Wednesday, December 10, 2014

Young Adult novel wins Adam Prize



A young adult novel, described by leading United Kingdom children’s author Mal Peet as “richly imagined, sinisterly futuristic and morally complex,” is the first of its genre to be awarded the 2014 Adam Foundation Prize in Creative Writing.

Craig Gamble wrote the winning book, The Watch List, as part of his 2014 Master of Arts folio at Victoria University of Wellington’s International Institute of Modern Letters (IIML). He says receiving the Prize is a great, and humbling, honour.

I'm completely blown away. This year spent in the MA programme has already been hugely rewarding.

“Being able to spend so much time thinking and talking about writing, and in the company of classmates and teachers who so deeply care about it, has been for me truly life-changing. I am very grateful to have had that experience.”

Craig has previously completed the Children’s Writing workshop and the Young Adult Writing Workshop at the IIML.

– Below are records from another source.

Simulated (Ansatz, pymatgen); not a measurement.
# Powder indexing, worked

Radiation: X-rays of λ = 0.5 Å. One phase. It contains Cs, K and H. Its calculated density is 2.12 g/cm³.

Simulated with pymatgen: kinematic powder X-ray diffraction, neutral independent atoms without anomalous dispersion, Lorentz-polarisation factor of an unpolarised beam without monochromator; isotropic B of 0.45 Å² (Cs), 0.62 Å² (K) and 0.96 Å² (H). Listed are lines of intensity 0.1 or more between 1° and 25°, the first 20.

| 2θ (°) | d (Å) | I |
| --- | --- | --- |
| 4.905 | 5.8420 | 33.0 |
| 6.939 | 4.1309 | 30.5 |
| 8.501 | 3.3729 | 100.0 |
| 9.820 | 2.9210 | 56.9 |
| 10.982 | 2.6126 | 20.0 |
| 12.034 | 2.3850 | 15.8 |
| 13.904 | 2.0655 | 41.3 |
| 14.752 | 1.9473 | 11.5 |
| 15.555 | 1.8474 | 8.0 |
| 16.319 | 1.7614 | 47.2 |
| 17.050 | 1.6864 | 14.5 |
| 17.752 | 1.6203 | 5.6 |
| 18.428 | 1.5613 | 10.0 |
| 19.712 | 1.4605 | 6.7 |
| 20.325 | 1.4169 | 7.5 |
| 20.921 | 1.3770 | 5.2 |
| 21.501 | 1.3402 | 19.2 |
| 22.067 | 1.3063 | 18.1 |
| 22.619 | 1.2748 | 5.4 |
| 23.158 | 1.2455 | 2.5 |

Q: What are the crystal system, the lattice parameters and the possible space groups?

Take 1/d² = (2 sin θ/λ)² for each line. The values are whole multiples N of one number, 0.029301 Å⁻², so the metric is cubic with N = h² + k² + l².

Supported by Wellingtonians Denis and Verna Adam through the Victoria University Foundation, the $3,000 Adam Prize is awarded annually to an outstanding student in the Master of Arts in Creative Writing programme at the IIML.

The Watch List imagines what would happen in a crisis if the hero’s sidekick had to take the lead. In a physically and morally dangerous city, its narrator has to come to terms with using everything at his disposal to survive.

Emily Perkins, a Senior Lecturer at the IIML and co-convenor of this year’s Master’s programme, says she was completely drawn in to the exciting and emotionally rewarding story.

“Craig’s writing is vivid and alive, with lots of thrilling action and a wonderfully-drawn teenage narrator navigating his increasingly frightening world with great heart. It will find a wide readership who will respond to the richly imagined setting, resonant characters and dramatic plot,” she says.

Carnegie Medal winner Peet, an examiner for Craig’s thesis, says he was “walloped between the eyes” by the novel.

“Events come thick and fast: this is a novel with its foot on the throttle most of the time… a story that has enormous energy and invention. I look forward to seeing it in print,” he says.

Previous Adam Foundation Prize recipients include acclaimed authors Eleanor Catton, Catherine Chidgey, Paula Morris and Ashleigh Young.